Too many children who are in domestic labour are victims of exploitation. As they clean, cook, care for their employer’s children, do heavy housework, they are deprived of rights due to them as children in international law — the right to play; visits with their family and friends; decent accommodation; and protection from sexual harassment or physical and mental abus

Too many children who are in domestic labour are victims of exploitation. As they clean, cook, care for their employer’s children, do heavy housework, they are deprived of rights due to them as children in international law — the right to play; visits with their family and friends; decent accommodation; and protection from sexual harassment or physical and mental abuse.

Children employed in private homes do not have access to the protection that is their right. Unlike other workers, they live behind closed doors, where no one witnesses their abuse and oppression.

Research suggests that, across the globe, more girls under the age of 16 are employed in domestic labour than in any other form of work. This form of child exploitation is the focus of growing global concern.

On 11th June 2004, the third World Day against Child Labour, the ILO focuses attention on child domestic labour with the release of a groundbreaking report in Geneva and across the world.

Let us each look into our own homes with open eyes. Children in domestic service are – above all – children.

Stories of domestic children

Senegal: Fatou Ndiaye is proud of herself

Fatou left her birthplace Monbaye at the tender age of 7. The daughter of poor peasants, she was obliged to leave her family to seek a better life in town.

Today, Fatou remembers the difficulties she faced when she first entered Dakar. "I came to the city in 1991. I was so small. I knew next to nothing. In the village I carried water, gathered wood. Work is very different here in town. I looked after babies, earning around 2,000 francs (US $3.60) a month. Sometimes I had kind employers; others beat me."

By the age of 13, Fatou was an experienced domestic worker able to wash, sweep and iron. Aged 15, her monthly salary was more than 10,000 F (US $18). Employed in a home, she worked for an employer whom she considered kind.

With her money, she provided for the needs of her mother and her two younger brothers. Sometimes she could even buy clothes for herself. And once a year, on the Festival of Tabaski, she returned to her village.

Fatou also joined an association of young working women of Khadimou Rassoul, where held the post of Assistant Secretary General. Here she learned what her rights were, how to organise and how to give voice to workers.

Her organisation, supported by the ILO and the non-governmental group ENDA Jeunesse Action, now has more than 300 members and has formed its own mutual insurance association through subscription. These funds help women when old age or maternity obliges them to set up their own income-generating activities (as employers prefer young women without children, believed to be more flexible).

As part of an effort to provide some stability in their precarious working lives, the women have set up their own health insurance, taken literacy classes and, when possible, sought higher-paying work.

The organisation has grown by stages. "We worked," says Fatou, "during all last year for four rights: the right to learn a trade; to read, to write; to organise; and the right to demand self-respect." These rights are starting to be recognised by employers. "They dare no longer mistreat us," she adds.
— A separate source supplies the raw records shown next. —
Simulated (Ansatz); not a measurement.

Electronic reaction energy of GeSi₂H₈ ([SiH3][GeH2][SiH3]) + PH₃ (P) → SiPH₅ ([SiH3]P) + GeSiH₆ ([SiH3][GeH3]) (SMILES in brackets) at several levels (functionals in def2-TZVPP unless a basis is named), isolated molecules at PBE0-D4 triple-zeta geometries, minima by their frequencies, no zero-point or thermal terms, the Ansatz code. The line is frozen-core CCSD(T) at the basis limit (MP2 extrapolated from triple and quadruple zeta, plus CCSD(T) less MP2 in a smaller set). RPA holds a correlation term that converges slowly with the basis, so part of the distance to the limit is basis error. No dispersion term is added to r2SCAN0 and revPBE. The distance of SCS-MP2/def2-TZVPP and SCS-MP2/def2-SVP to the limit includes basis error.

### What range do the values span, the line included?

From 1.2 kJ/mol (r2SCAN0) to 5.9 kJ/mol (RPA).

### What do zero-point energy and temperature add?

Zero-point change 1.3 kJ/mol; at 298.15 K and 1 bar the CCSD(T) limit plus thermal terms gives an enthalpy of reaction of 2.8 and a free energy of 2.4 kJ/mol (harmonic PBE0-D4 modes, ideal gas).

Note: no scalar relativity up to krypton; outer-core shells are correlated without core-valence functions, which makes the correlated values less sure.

Fatou also takes pride in their participation in the May Day parade. "This surprised everyone. No one had ever imagined that we had the ability to defend our rights, voice our complaints by acting out our daily lives, or access the media. We had this idea and the ENDA supported us." Fatou was also delegated by her comrades to participate in the International meeting of Child and Youth Workers of West Africa.

Fatou concludes with a smile: "Now, I can be proud of myself."

Philippines: Gloria and the law that changed her life

Gloria was only 13 when she entered employment as a domestic worker in the Philippine city of Pasig. All Gloria wanted was to save money so she could attend secondary school back home in the countryside. But this proved impossible when her mother, Chedita - who had just remarried - started taking 75% of Gloria's wage.

Five months later Gloria was told to take care of an epileptic adult daughter of her employer. Already struggling to complete all the other domestic chores, Gloria was unable to cope with the sick woman. Her employers hit her for not taking proper care of their child.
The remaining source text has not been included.